Movie Review: Mysteries of Pittsburgh

Based on a novel by Michael Chabon, The Mysteries of Pittsburgh is the sophomore effort of Rawson Marshall Thurber, coming off the hugely successful Dodgeball (which he got off the Terry Tate Office Linebacker shorts).  Of particular interest because Thurber graduated USC’s Peter Stark Producing Program a few years before me, and even came to speak during one of our classes.  He’s a talented, well-spoken guy and I’m ashamed to admit it took me until this was on HBO to catch up with it.

When this was announced it has a lot of people scratching their heads, because Thurber could have had his choice of big budget studio comedies – taking a layup that would have further cemented his status as a go-to studio comedy guy (I say all that not knowing the exact circumstances of his situation).  But if you’re going to take a risk, I guess Chabon is an interesting choice.

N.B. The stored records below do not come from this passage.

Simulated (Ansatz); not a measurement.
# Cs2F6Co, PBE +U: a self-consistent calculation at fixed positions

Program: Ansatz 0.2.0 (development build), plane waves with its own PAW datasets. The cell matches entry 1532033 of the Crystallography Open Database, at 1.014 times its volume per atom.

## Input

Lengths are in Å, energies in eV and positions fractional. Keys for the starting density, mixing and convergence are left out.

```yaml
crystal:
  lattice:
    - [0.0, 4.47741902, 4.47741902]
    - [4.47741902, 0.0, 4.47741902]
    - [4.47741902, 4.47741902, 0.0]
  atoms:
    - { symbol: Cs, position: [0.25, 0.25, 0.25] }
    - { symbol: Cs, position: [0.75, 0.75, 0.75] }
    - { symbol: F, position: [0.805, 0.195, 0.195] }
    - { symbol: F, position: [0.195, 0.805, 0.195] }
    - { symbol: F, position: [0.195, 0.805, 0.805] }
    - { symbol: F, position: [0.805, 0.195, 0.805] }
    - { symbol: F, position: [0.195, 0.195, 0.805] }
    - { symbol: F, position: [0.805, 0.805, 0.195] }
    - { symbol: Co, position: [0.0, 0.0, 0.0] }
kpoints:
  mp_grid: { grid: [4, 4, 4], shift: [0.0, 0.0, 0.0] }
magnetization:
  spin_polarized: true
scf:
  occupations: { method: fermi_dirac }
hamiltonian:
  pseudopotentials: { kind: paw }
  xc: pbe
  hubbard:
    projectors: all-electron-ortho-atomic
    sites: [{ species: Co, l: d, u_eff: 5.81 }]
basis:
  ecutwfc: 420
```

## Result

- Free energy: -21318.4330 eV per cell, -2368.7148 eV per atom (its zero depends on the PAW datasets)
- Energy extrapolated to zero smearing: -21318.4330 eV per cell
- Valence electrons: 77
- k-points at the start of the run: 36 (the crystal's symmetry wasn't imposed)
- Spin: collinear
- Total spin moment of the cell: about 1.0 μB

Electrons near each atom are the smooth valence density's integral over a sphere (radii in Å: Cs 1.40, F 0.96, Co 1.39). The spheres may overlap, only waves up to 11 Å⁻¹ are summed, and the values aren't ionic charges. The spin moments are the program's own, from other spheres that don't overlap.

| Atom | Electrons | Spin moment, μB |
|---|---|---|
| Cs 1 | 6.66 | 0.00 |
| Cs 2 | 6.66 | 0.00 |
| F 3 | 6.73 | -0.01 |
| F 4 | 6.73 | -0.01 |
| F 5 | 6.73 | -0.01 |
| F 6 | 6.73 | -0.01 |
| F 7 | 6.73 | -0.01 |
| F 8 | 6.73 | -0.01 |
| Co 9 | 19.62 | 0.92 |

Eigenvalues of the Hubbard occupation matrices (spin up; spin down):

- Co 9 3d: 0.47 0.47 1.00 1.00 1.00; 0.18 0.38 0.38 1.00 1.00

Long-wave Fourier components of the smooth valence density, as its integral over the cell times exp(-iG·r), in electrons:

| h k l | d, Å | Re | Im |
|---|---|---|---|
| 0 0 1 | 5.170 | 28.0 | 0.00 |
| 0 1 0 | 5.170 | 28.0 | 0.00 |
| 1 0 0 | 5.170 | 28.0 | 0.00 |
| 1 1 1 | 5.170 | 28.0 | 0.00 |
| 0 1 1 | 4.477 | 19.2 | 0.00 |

And Thurber puts forth a really well-directed film here. Nick Nolte hasn’t been this good in a while, and Mena Suvari was never good – so casting her as the girl we grow to hate is perfect.  And Sienna Miller holds her own, something I did not expect.  For me, she is overexposed with too little to show for it. Everytime I see her photo (usually pale and pasty and naked) see looks like she just woke up – and somehow whenever I see her onscreen she pulls it together and looks incredible.

Playing Art Bechstein, our hero so to speak, is Jon Foster (who also happened to star in my friend’s film Stay Alive). I almost didn’t recognize him here, as he seems to have lost a lot of weight.  He’s the straight man in this film, but even still you can exude some charisma. And I guess this was my problem with the movie – he has none. I’m bored by him, which maybe was the point. He’s a decent actor, but the weight of this film is too much to carry on his shoulders. Interestingly, he, nor his character, are credited on IMDB. Seems particularly odd because he’s the lead.

The first half of the story got me really engaged, a post-collegiate coming-of-age story – which could have been like every other ‘I’m too smart for this shitty existence’ film, but just wasn’t. About halfway through it takes some odd turns.  I don’t want to spoil it for anyone, but what seems like inconsistencies in Art’s choices will really baffle you. And possibly creep you out.

Looking forward to Thurber’s next film, which I will see well before it hits HBO…

Movie Review: The Fighter

It is 2011, but The Fighter is currently duking it out with The Social Network for my favorite film of 2010.  That may give you a clue into how I felt about this movie as a whole.  See a previous post as to why I was slacking on going to the theatre.  I also have to see True Grit (and hopefully 127 Hours).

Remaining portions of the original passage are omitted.